Crippled by Idealism

I had the opportunity to sit down with Page Hamilton a few nights ago and drink and listen to stories. The night was surreal and the conversation was excellent. He’s a smart guy with opinions. I like people with opinions because it always prompts conversation and makes me think. There was too much conversation to even begin to paraphrase it here but music publishing and distribution was talked about and it got me to thinking about a few things.

Page presented the hypothetical question of, “If someone offered you a record deal right now for $20,000 dollars would you take it.” This is an easy answer for me and it should be for anyone else that really thinks about it. If you do the math on that and factor in taxes, you will make roughly $6.92/hour after taxes if you did music full time for one year. I love music, but that doesn’t pay the bills and I want to do music for longer than a year. On the other side of that, if they are paying you that much how much are they really trying to shop you around? How much of that money will they take IF you do succeed?
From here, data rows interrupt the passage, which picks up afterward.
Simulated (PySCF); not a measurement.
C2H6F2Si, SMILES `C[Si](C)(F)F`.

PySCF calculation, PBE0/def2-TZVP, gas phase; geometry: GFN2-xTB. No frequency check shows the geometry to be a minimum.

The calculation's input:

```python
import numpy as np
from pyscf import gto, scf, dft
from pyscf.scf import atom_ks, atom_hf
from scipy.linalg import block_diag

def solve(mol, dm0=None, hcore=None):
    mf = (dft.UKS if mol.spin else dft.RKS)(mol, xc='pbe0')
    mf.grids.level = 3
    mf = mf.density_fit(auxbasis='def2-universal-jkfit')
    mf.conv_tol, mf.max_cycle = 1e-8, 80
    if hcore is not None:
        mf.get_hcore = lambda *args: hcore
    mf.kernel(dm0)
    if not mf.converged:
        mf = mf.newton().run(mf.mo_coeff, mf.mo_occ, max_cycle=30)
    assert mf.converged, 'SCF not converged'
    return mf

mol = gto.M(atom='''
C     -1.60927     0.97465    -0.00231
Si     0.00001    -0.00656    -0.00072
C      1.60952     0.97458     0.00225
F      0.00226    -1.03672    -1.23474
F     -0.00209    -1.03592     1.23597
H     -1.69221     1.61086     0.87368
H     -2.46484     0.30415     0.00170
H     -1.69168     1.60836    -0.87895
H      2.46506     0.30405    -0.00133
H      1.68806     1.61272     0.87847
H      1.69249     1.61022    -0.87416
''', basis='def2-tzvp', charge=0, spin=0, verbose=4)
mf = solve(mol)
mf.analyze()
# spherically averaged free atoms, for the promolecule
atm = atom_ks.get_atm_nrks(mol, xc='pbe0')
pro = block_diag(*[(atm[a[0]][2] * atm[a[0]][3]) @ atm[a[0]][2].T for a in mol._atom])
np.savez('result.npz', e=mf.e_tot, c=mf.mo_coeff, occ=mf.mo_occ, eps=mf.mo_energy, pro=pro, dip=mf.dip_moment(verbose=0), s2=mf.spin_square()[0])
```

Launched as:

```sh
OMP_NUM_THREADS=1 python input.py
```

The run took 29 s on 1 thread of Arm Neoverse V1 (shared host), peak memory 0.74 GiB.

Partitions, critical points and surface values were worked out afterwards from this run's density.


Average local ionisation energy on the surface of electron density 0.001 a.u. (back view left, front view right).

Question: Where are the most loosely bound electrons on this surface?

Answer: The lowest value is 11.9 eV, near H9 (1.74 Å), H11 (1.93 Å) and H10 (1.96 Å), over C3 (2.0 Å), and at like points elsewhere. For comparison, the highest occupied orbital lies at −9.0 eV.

Now, let’s look at what you’re signing away. What if you signed and the label didn’t like the record you made for $7/hour. Well guess what, they can sit on it indefinitely. Your contract would likely make you exclusively theirs which means you might not even get to release the record you got payed dick to make. Worse yet, they might not let you release another one while under contract with them. You will have essentially accepted $7/hour for someone to take your work and put it in a closet. You’d then find yourself having to work a day job to pay the bills while a bunch of people that have nothing to do with your music control your art and ultimately your life. You’re back where you were when you started only now you don’t control your art.

There is a solution to this. Don’t let anyone handle your art other than you. If you control your money then you control your art. Get a job you like enough to do regularly and use it to finance your life so that you can make music and have control of the only reason there is to get up in the morning. Your job is the toll you pay to have control of your life and your art, get used to it. If you make your art on your terms, distribute it on your terms, and get famous on your terms then you can quit your job. Don’t count on it though. Plan like it might never happen and you’ll be able to create art indefinitely and it will always have as much integrity as you have.

My point is this. Don’t get so caught up in your ideals that anything that isn’t exactly what you had intended is discredited as selling out. It isn’t. When you start making poor decisions based on ideals you are crippling your ability to do the only thing you love to do.